PCRE: Perl Compatible Regular Expressions

This document uses syntax diagrams to visually explain PCRE syntax. PCRE is available as an extension for Apache, NGINX, PHP, Python, Go, and others.

regular expression

regular expression

The overall syntax of PCRE is the following:

pattern

A pattern is one or more branches to try, each separated by a vertical bar. When there's two or more branches, this is known as alternation. Branches are tried from left to right until one of the branches match. If none of the branches match, the pattern fails. An empty branch will automatically match.

branch

A branch contains metacharacters and literal characters (nonmetacharacters) that make up what to match. Metacharacters have special meanings that may involve a sequence of one or more characters. Literal characters match themselves.
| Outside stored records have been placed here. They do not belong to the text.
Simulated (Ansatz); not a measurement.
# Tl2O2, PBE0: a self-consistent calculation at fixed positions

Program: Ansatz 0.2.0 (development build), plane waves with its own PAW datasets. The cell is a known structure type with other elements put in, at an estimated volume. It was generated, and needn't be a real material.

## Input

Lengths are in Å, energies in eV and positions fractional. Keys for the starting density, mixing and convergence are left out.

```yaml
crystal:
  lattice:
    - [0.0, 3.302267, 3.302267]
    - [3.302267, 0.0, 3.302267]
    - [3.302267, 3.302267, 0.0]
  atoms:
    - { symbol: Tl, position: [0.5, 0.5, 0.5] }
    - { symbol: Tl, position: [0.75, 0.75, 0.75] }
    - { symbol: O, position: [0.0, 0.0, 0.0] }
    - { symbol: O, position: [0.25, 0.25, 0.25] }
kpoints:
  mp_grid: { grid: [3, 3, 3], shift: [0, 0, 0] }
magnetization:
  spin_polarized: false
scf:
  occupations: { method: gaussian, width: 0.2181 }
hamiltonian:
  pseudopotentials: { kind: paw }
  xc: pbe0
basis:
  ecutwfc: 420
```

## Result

A quantifier cannot come after a subexpression that is a comment or an escape sequence that is an assertion or reset match start.

literal character (nonmetacharacter)

Within a branch, any character that is not one of the following metacharacters is treated as a literal character:

( ) [ | * + ? \ . $ ^

Additionally, { is considered a metacharacter if it forms a valid quantifier, otherwise it is treated as a literal character.

By default, a literal characer matches a single character. A literal character may be followed by a quantifier to change this behavior.

Preceding a metacharacter by a backslash forms an escape sequence that will make a metacharacter match the literal character instead. See character quoting.

wildcard `.`

Within a branch, the dot metacharacter matches any character except if the character is the start of a valid newline sequence. The dot may be followed by a quantifier to change how many characters it matches.

In dotall mode, the dot matches any character.

Note: The escape sequence \N behaves like the dot wildcard with the exception that dotall mode does not affect it; it never matches the start of a valid newline sequence.

character class

Within a branch, a character class matches a single character within a set of characters. A quantifier may come immediately after the closing bracket of the character class to change how many characters it matches.

escape sequence: valid escape sequences include non-printing characters (\a\b\c\e\f\n\o\r\t\x), character types (\d\D\h\H\p\P\s\S\v\V\w\W but not \C\N\R\X), and character quoting. \b is treated as a backspace character within a character class (same as \x08).

POSIX character class

A POSIX character class may appear within a character class.

alnum: same as [:alpha:][:digit:]
alpha: letters
ascii: ASCII codepoints 0 through 127
blank: space or tab only
cntrl: control characters
digit: decimal digits (same as \d)
graph: same as [:alnum:][:space:]
lower: lowercase letters
print: same as [:graph:][:space:], except not any controls
punct: printing characters, excluding letters, digits, and space
space: whitespace (same as \s since v8.34)
upper: uppercase letters
word: "word" characters (same as \w)
xdigit: hexadecimal digit, same as [0-9A-Fa-f]

escape sequence

An escape sequence may appear within a branch. Additionally, they may appear within a character class depending on the escape sequence. A quantifier may come after an escape sequence appearing in a branch depending on the escape sequence.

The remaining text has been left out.